The report found that total assets under management in portfolios screened for socially concerned investors rose from $1.49 trillion in 1999 to $2.03 trillion in 2001. The portfolios include socially screened mutual funds and separate accounts managed for socially conscious institutions and individual investors. According to the 2001 Nelson's Directory of Investment Managers, there is a total of $19.9 trillion in professionally managed investment assets of all types in the United States, compared to $16.3 trillion in 1999.

The strong performance of the funds helped spur the boom. All 6 of the socially responsible index funds listed on Indexfunds.com show 1-year returns in the neighborhood of -20%, besting the S&P 500 by about 5%. Over 3, 5 and 10 year periods, the performance of the SRI funds has about equaled that of the S&P 500.

Steve Schueth, spokesperson for the Social Investment Forum and president of First Affirmative Financial Network said: "This data would be remarkable at any point in time, but it is particularly striking when you realize that we had bearish markets for most of the time period covered by this study. Defying conventional thinking, social investing has grown considerably over the past two years. This speaks volumes about the staying power of this industry and about the commitment of socially conscious investors to the dual objectives of making money and making a difference."
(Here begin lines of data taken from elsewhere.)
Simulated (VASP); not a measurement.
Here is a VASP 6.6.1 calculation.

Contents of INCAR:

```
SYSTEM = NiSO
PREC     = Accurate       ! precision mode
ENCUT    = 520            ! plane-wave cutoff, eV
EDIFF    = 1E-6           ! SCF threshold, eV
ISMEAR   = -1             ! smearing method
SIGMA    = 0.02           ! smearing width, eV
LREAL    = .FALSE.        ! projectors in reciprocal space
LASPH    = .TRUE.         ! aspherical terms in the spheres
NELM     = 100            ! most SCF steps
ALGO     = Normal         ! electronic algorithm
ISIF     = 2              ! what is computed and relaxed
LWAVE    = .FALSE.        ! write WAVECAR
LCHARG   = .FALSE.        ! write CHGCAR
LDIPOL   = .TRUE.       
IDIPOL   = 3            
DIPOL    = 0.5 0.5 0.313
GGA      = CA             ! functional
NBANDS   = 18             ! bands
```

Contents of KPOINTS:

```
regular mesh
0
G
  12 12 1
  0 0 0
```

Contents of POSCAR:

Additional findings of the Social Investment Forum's 2001 Report on Socially Responsible Investing Trends in the United States include:

  • Over $2.3 trillion resides in professionally managed portfolios utilizing one or more of the three strategies that together define socially responsible investing in the U.S. - screening, shareholder advocacy, and/or community investing. By this broader measurement, socially and environmentally responsible investing in the United States grew 8 percent from $2.16 trillion in 1999 to $2.34 trillion in 2001.
  • Nearly one out of eight dollars under professional management in the United States today is involved in socially responsible investing. The $2.34 trillion being managed by major investing institutions (including pension funds, mutual fund families, foundations, religious organizations and community development financial institutions) for socially concerned investors accounts for nearly 12 percent of the total $19.9 trillion in investment assets under management in the U.S.
  • Assets in separate accounts managed for institutional clients and individual investors grew by nearly 40 percent from 1999 to 2001. These socially screened private portfolios rose to $1.87 trillion in 2001 from $1.343 billion in 1999, from $433 billion in 1997, and up from just $150 billion in 1995.
  • There are now 230 mutual funds in the United States that incorporate social screening into the investment process. In 1999, 168 socially screened mutual funds were identified, while 230 such funds were recorded in 2001. (This number does not include multiple share classes of the same fund.) Due to the sustained market downturn, the assets of socially screened mutual funds were flat: $153 billion in 2001 and $154 billion in 1999.
  • Tobacco is the most widely screened group of stocks in screened portfolios. Other broadly utilized screens include weapons; human rights; employment/equality; alcohol; the environment; and gambling.
  • Assets are up for socially aware investors using both screening and shareholder advocacy to encourage greater corporate responsibility. Assets in portfolios utilizing both strategies grew from $265 billion in 1999 to $601 billion in 2001. Most of this substantial increase was due to the fast-rising number of major institutions that are both screening for (or divesting themselves of) tobacco stocks in addition to undertaking some form of shareholder activism.
  • More than $900 billion in investment assets are leveraged through shareholder advocacy. Institutions and mutual fund families used the power of their $906 billion stake in corporate America to sponsor or co-sponsor proxy resolutions on social issues. Despite the extended slump in the stock market, the $906 billion was nearly equal to the $922 billion in total social shareholder activism reported in 1999.
  • Community investing grew by 41 percent between 1999 and 2001. Assets held and invested locally by community development financial institutions (CDFIs) based in the United States totaled $7.6 billion in 2001, up from $5.4 billion in 1999.